A Behind the Scenes Look at Christmas Around the World Artistic Director, Jeanette Geslison


Jeanette Geslison grew up dancing classical ballet. When she attended BYU, she joined the basic folk dance ensemble and fell in love with exploring cultures through movement. Now as the artistic director of BYU’s Christmas Around the World, she shares the beautiful diversity of dance with students and audiences. This year’s performance will include a traditional Indonesian dance backed with the beat of this drum.

In 1987, Jeanette Geslison traveled from her home in Denmark to study dance at Provo’s true blue university. Every year since, she has participated in the annual Christmas Around the World concert. She began as a student dancer, and now she’s worked as the artistic director of the production for nine years. Each year she centers the dances around a common theme.

She has planned this year’s production since January and themed it “Light in the Window.”

Blue Christmas: Celebrating the color of peace and BYU

As someone who’s studied and taught international folk dance for more than 20 years, Christmas Around the World always resonates with Jeanette. Because of her own experience of immigrating to the United States from Denmark, this year’s theme especially strikes a chord.

“We live in a world that’s on the move,” she says. “I was interested in looking at how that movement has influenced the dance and music traditions. We’re calling this upcoming concert ‘Light in the Window’ because some traditions put a light in the window for travelers to help them see where they are. We’re exploring the concept that we can be a light unto all people.”

To her, the color blue primarily symbolizes hope — which links to this year’s theme of the migration.

“There are a lot of reasons why people move from one place to another. It’s my hope that we can experience some sort of peace by reaching out and being accepting and feeling the richness that we can gain from learning from others,” Jeanette says.

Around age 10, Jeanette attended performances of BYU’s Living Legends and BYU’s Young Ambassadors on separate occasions, during the groups’ international tour stops in Denmark. Enthralled with the idea of dancing on stages across the world, Jeanette started dreaming.
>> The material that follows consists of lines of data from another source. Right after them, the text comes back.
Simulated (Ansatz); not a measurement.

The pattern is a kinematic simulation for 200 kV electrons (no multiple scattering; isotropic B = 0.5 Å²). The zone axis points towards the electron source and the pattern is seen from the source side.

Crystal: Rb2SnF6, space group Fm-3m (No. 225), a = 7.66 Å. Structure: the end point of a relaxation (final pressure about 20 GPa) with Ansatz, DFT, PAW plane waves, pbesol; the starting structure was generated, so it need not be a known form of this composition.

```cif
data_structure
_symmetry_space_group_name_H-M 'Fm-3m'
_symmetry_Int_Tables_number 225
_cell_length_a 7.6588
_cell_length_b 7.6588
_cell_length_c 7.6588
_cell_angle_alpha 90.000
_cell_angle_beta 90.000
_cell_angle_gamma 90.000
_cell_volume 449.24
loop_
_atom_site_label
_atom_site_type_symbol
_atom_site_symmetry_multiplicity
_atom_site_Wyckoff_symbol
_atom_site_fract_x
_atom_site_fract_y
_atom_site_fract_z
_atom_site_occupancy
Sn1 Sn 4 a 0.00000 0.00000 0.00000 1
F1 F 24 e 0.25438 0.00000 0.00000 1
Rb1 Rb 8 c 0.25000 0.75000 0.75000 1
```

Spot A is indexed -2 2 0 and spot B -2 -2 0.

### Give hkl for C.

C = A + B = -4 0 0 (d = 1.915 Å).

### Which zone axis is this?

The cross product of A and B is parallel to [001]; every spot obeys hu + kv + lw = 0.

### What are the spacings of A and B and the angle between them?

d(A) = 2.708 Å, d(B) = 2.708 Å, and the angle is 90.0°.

At age 18, she arrived in Provo and this classically trained ballerina auditioned for several dance companies — one of which was folk dance. She hadn’t had much experience in folk beyond learning traditional Danish dances from her grandmother, but when she started in the basic group on campus, she was hooked.

Jeanette had originally planned to stay one year. Each year presented a reason to stay for another — to audition for a higher dance team, to finish her degree, to marry Mark Geslison. And she’s lived in Provo ever since.

“One thing I’ve found over the years is I just followed my passion. I felt drawn to it,” she says.

Her passion has brought the joy of dance to others through teaching and performing.

“I never had a goal of being artistic director of the folk dance ensemble one day,” she says. “That was never part of my plan. I just knew I love to do this. Following passion can be a good thing because it can take you through doors you just never imagined you would be able to go through.”

Now leading the longest-running Christmas production at BYU, Jeanette plans year-round for the December production. This year’s performance will bring together over 200 dancers and musicians onto the stage at the BYU Marriott Center.

This year, students will contribute to the theme by sharing stories and traditions from immigrants. Some students are lucky enough to perform the folk dance from a country where their family originates.

“I involve the students because they are the heart of this concert,” she says.

The theme, “Light in the Window,” explores how people have come to the United States and brought their cultures and dances with them. The show will explore how those cultures affect dance in the United States and how the United States affects those dances.

“I understand what it feels like to come from somewhere else and be in a new place,” she says. “I was lucky enough to feel like I fit in quickly.”

She attributes that assimilation to the fact that she found community with people who have her same beliefs at BYU.

“But I know a lot of people who move from one place to the next and don’t feel like they fit in immediately,” she says. “I would hope that the concept of this particular concert would inspire people to be more understanding, reach out more and be more inclusive.”

No Time for the Blues

Each year, Christmas Around the World takes the stage of the BYU Marriott Center the week after Thanksgiving. The dancers practice for weeks in advance, but most audience members don’t realize that the dancers and crew have less than one week to set up and rehearse in the space they perform.

“We have to be vigilant about organizing every part of the production so we know exactly what our timeline is,” Jeanette Geslison says.

Here’s a backstage pass to the week leading up to Christmas Around the World:

  • Monday: Stage crew begins setting up in the BYU Marriott Center around 4 a.m., putting up lights, trusses and set pieces.
  • Tuesday: Stage work continues. They pause at 11:30 for devotional. In the evening, all performers attend the first tech rehearsal at the Marriott Center.
  • Wednesday: Both students and guest performers attend a second tech rehearsal.
  • Thursday: Guest performers work with technicians on a detailed sound check during the day. In the evening, everyone attends the one and only dress rehearsal.
  • Friday: About 5,000 elementary school children from all three school districts in Utah County attend the children’s matinée in the morning. First full show opens to the public in the evening.
  • Saturday: Matinée and evening performances are open to the public.